How Moses Built America
Fans of Dan Brown’s latest novel, “The Lost Symbol,” may well profit by perusing Bruce Feiler’s new book, which argues that the true secret of American history is not Masonic, but Mosaic. “Moses helped shape the American dream,” Feiler writes toward the end of “America’s Prophet: Moses and the American Story.” “He is our true founding father. His face belongs on Mount Rushmore.” Feiler’s book reads like a brief for such an addition to the famous monument.
Part history lesson, part travelogue, part family memoir, “America’s Prophet” traces the use (and abuse) of Moses and the Exodus narrative throughout American history, from the arrival of the Pilgrims to the presidential campaign of Barack Obama. Feiler, whose previous books include “Walking the Bible: A Journey by Land Through the Five Books of Moses” (William Morrow, 2001) and “Abraham: A Journey to the Heart of Three Faiths” (William Morrow, 2002), wandered across America, visiting such places as Plymouth, Mass.; Independence Hall in Philadelphia; Ripley, Ohio (one of the stops along the Underground Railroad); the battlefield at Gettysburg; the Statue of Liberty; Hollywood, and his in-laws’ Seder table; conversing with historians, curators and religious leaders along the way.
Feiler even scored an Oval Office audience with then-president George W. Bush (a fan of his book on Abraham). Bush famously referred to Jesus as his favorite philosopher; one suspects that after reading Feiler’s new book, the former commander in chief would change his answer to Moses.
In clear, engaging prose, Feiler demonstrates how the figure of Moses appealed to Americans across political and religious spectrums. Puritans and freethinkers, slaves and slave owners, capitalists and communists, Mormons and Jews, gay rights activists and computer moguls have looked to Moses as a leader and to the Exodus narrative as a template for their causes.
This persistence of Moses in the American imagination, Feiler argues, is attributable to the fact that the motifs of the biblical narrative — overcoming oppression, balancing a desire for liberty (Exodus) and the need for order (Sinai), establishing a just social order — have proved so pertinent to our historical experience.
Much of the history recounted in “America’s Prophet” is well known, but Feiler is a cheerful and earnest guide. His book is most original when he travels to lesser-known corners of the American experience, such as Clark’s Island, Mass., the site of “America’s first Sabbath,” or when he recounts the troubled history of the Liberty Bell and shows how Masonic and Mosaic symbols met during George Washington’s first inaugural ceremony. Though he does not ignore the dark side of the story (such as the use of the Exodus narrative by pro-slavery forces and to underwrite imperialist projects), Feiler clearly wants his readers to appreciate the enduring appeal of Moses. For Feiler, the biblical prophet serves as the social and political conscience of America and ultimately as a unifying figure, a force for pluralism and tolerance.

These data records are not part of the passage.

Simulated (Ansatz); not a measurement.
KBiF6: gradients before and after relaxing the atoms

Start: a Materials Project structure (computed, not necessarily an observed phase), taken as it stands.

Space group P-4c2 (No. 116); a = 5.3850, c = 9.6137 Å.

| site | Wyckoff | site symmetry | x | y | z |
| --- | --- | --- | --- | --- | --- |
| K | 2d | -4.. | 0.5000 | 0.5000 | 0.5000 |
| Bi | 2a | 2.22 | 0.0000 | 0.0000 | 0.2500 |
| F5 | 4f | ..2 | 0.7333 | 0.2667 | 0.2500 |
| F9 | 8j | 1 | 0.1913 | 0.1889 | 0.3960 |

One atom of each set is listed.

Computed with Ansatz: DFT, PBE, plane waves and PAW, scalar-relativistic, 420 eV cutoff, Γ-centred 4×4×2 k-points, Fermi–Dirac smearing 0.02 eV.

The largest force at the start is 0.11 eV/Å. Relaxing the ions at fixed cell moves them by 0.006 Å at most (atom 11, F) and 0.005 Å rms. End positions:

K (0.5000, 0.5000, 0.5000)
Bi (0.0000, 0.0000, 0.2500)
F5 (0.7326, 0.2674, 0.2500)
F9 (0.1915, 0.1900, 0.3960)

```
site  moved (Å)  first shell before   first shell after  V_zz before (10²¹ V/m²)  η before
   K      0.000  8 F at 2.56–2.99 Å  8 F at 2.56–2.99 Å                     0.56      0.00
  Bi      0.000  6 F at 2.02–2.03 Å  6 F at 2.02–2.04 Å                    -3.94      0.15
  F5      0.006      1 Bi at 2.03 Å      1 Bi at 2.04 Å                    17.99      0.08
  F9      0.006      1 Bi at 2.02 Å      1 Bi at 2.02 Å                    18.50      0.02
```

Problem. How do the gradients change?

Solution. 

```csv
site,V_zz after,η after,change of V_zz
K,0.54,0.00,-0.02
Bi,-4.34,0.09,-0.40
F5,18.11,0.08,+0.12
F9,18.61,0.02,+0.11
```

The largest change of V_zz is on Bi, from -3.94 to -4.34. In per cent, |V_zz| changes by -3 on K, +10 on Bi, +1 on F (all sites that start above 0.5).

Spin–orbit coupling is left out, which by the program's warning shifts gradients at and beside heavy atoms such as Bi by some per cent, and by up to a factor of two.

Feiler could have lingered longer on some of his wanderings and pondered more deeply the tensions within, and implications of, his account. His discussion of Puritanism would have benefited from a mention of Calvin and the political Hebraism of Reformed theology. While he briefly discusses the recent U.S. Supreme Court cases about the display of the Decalogue on public property, Feiler leaves out the contemporaneous controversy over Alabama’s former chief justice Roy Moore and his Ten Commandments monument. And he might have struggled with the limits of the analogy between biblical Israel and the United States. (Consider the difference between the ending of Cecil B. DeMille’s epic movie “The Ten Commandments” — with Charlton Heston’s pronouncement [based on Leviticus 25:10] — “Go, proclaim liberty throughout all the lands, unto all the inhabitants thereof” — and that of the biblical narrative, which continues on with the Book of Joshua and the conquest of Canaan.)
Feiler concludes that “Moses actually helped shape American history and values, helped define the American dream, and helped create America.” That’s not quite right, of course. It wasn’t Moses who shaped America, but Americans who saw themselves as the “newly chosen” (or, in Lincoln’s famous phrase, “almost chosen”) people and attempted to shape the country accordingly. But as Feiler has shown, Americans also shaped the Moses whom they took for a model and a teacher — a prophet fashioned and constantly refashioned in our own likenesses.
Jerome E. Copulsky is assistant professor of philosophy and religion and director of Judaic studies at Goucher College.